Table of contents

How do I scrape content from behind a login wall using Colly?

Scraping content from behind a login wall with Colly requires simulating the authentication process that a real user would follow. This involves handling login forms, session management, and potentially dealing with security measures like CSRF tokens.

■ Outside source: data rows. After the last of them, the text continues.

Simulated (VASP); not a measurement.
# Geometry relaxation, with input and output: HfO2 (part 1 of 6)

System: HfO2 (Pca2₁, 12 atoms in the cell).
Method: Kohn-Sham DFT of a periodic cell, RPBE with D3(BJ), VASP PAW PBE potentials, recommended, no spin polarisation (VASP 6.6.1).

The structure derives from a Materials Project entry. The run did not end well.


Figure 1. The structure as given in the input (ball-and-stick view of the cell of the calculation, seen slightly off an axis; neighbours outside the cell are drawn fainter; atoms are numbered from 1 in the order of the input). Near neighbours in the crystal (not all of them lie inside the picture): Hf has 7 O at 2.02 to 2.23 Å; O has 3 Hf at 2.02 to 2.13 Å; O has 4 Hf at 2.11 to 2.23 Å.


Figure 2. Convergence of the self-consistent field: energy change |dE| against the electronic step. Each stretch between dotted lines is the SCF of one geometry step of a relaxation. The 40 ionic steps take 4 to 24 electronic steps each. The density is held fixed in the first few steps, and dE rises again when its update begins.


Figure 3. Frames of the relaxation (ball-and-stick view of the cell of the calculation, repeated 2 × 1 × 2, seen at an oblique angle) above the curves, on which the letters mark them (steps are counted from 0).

Understanding Authentication Flow

Before implementing login functionality, you need to analyze how the target website handles authentication:

  1. Form-based authentication - Most common, uses HTML forms with POST requests
  2. Token-based authentication - Uses CSRF tokens or other security measures
  3. Session management - Relies on cookies or session storage
  4. Multi-step authentication - May require captcha or two-factor authentication

Installation

First, ensure you have Colly installed:

go get -u github.com/gocolly/colly/v2

Basic Login Implementation

Here's a comprehensive example that handles form-based login:

package main

import (
    "fmt"
    "log"
    "net/url"
    "strings"

    "github.com/gocolly/colly/v2"
    "github.com/gocolly/colly/v2/debug"
)

func main() {
    // Create collector with user agent and debugging
    c := colly.NewCollector(
        colly.UserAgent("Mozilla/5.0 (Windows NT 10.0; Win64; x64) AppleWebKit/537.36"),
    )

    // Enable debugging (optional)
    c.SetDebugger(&debug.LogDebugger{})

    // Set up error handling
    c.OnError(func(r *colly.Response, err error) {
        log.Printf("Error: %s", err.Error())
    })

    // Variables to store form data
    var csrfToken string
    var loginURL string

    // Step 1: Visit login page to get CSRF token
    c.OnHTML("form[action*='login']", func(e *colly.HTMLElement) {
        loginURL = e.Request.AbsoluteURL(e.Attr("action"))
        csrfToken = e.ChildAttr("input[name='_token']", "value")
        fmt.Printf("Found login form: %s\n", loginURL)
        fmt.Printf("CSRF Token: %s\n", csrfToken)
    })

    // Visit the login page first
    err := c.Visit("https://example.com/login")
    if err != nil {
        log.Fatal("Failed to visit login page:", err)
    }

    // Step 2: Submit login form
    loginData := url.Values{
        "email":     {"your_email@example.com"},
        "password":  {"your_password"},
        "_token":    {csrfToken}, // Include CSRF token if present
        "remember":  {"1"},       // Optional remember me checkbox
    }

    // Perform login
    err = c.Post(loginURL, loginData)
    if err != nil {
        log.Fatal("Login failed:", err)
    }

    // Step 3: Set up scrapers for protected content
    c.OnHTML(".protected-content", func(e *colly.HTMLElement) {
        fmt.Printf("Title: %s\n", e.ChildText("h1"))
        fmt.Printf("Content: %s\n", e.ChildText(".content"))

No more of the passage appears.